Press Release
October 18, 2010


As Typhoon Juan (international name Megi) makes landfall on the Philippine area of responsibility today, Senator Edgardo J. Angara reminded the Philippine government to prioritize the much-needed modernization of PAG-ASA's technology and training.

"We have only seen about half the number of typhoons that we normally see in a year. It is wise to assume that we will see more storms before the year ends, so we must make sure that the first line of defense--in this case, PAG-ASA--is up-to-date in their forecasting technology," he said.

Angara, chair of the Senate Committee on Science and Technology, recently presided over a hearing to discuss the budget of the Department of Science and Technology (DOST) and PAG-ASA. The proposal to modernize these agencies were brought up as a response to hugely inaccurate tracking of Typhoon Basyang earlier this year.
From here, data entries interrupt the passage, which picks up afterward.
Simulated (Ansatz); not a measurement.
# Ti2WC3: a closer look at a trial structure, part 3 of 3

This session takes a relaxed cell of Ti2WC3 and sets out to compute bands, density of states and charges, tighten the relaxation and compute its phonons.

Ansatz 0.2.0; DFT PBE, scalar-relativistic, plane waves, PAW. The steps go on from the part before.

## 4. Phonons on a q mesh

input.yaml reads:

"The PAG-ASA will always be in the forefront in these kinds of situations, which is why there is an urgent need to update their equipment and provide training for their personnel as soon as possible. The accuracy of their forecasts and their ability to help prepare the people for high-risk situations are big factors in minimizing the damage done by these calamities," he stressed.

According to Angara, the flow of information from PAG-ASA to the other agencies such as the National Disaster Coordinating Council is vital when facing natural calamities such as Typhoon Juan.

"The NDCC, the Coast Guard, the Air Traffic Controllers and the regional risk management reduction divisions all rely on data from PAG-ASA. Then it becomes their task to work with each other, using this information to avert disasters," he explained.

Angara also reminded the public to keep in touch with their family and have emergency numbers on hand, and be ready for anything that might happen.

"We should learn from Ondoy, and the other calamities that we went through. We should keep in contact with our families when we go out of the house and we must also make sure that we have emergency supplies at home such as food, water, candles and batteries," he said.